One of Alastair Cook’s problems is that he plays every one-day innings as if it might be his last. He positively clings to the crease, grimly trying not to make a mistake. The better approach might be to play as if he doesn’t give a toss, but say what you like about Alastair – tosses he gives.
Bowlers can do what they like at Cook. It’s like bowling at a cone or a cardboard cut-out. He just sits there passively while you prod away at him with something sharp. After the sixth one-day international against Sri Lanka, Cook said that he was hitting them well in the nets. If he hadn’t actually specified that it was balls he was hitting, you’d think he might have meant walls – using his head.
There are no prizes for effort in cricket and in one-day cricket there aren’t even prizes for runs unless you can score them quickly enough. It doesn’t matter why you drop simple chances or miss straight balls, all that matters is that you do. Cook is.
We don’t blame Cook for hanging about in the one-day team. It’s his job to retain confidence in himself in the face of all evidence to the contrary. Half of the battle of international sport involves bullshitting your opponent that you’re something you’re not. The best way to achieve that is to start off by bullshitting yourself. This is why we pay other people to see things clearly: coaches and selectors, for example.
One of the main reasons why Cook was made one-day captain is because they thought it would undermine him to have someone else in charge of the 50-over side ahead of the next Ashes. The same people who reached that conclusion might now want to consider just what effect an endless series of defeats and humiliating underperformance might be having on their boy.
Of course the next few months might be a disaster, but the strange thing is, it might not go too badly once we are in Aus.
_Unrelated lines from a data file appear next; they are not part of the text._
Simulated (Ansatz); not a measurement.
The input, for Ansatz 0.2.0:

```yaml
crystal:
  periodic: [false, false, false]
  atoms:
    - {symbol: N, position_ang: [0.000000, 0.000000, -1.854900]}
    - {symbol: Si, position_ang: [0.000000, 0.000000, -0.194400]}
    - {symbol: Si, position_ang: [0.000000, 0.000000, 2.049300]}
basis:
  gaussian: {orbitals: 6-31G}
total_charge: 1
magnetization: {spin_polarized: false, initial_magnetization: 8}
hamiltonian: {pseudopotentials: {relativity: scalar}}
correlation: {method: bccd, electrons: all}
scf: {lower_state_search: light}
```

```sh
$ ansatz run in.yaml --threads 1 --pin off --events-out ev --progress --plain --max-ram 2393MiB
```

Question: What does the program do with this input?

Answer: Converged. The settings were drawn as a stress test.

I think we have a reasonably good ODI side for Aussie conditions and Cook has a decent track record batting out there.
If it does go OK, the ECB will paper over the cracks in the administrative system yet again and make the same mistakes all over again. If it does turn out to be a disaster, there will be a fit of liver-eating, something or other will be changed which will yield fruit a couple of years hence and then go pear-shaped in time for 2019.
Lots to look forward to in the ODI stakes for years to come, then.
At least we have some intriguing-looking test matches to follow over the Christmas break, even though (or perhaps because) none of them involve England.
I believe that Cook has played about 5 ODIs in Australia. The results are not pretty. Even in Tests, Cook’s record against Australia is about 28, with the exception of one series.
Back of an envelope, Cook’s test average in Aus, circa 50.
http://cricketarchive.com/Archive/Players/45/45128/t_Batting_by_Ground.html
Also bear in mind that we will only be playing one of those WC matches against Aus – unless we (and they) do very well in the tourney.
We all agree that Cook was the wrong choice as ODI skipper and shouldn’t be playing ODIs at all. My point is that this is precisely the wrong time to drop him, both in the WC cycle (ie just before the tournament) and also given the location of that tournament.
Now do the analysis and remove the only series where he did well against Australia – 4 of those series. By the way, I was talking about ODI stats. Are you Paul Downton? The fact that is that Cook has a poor overall record in Australia.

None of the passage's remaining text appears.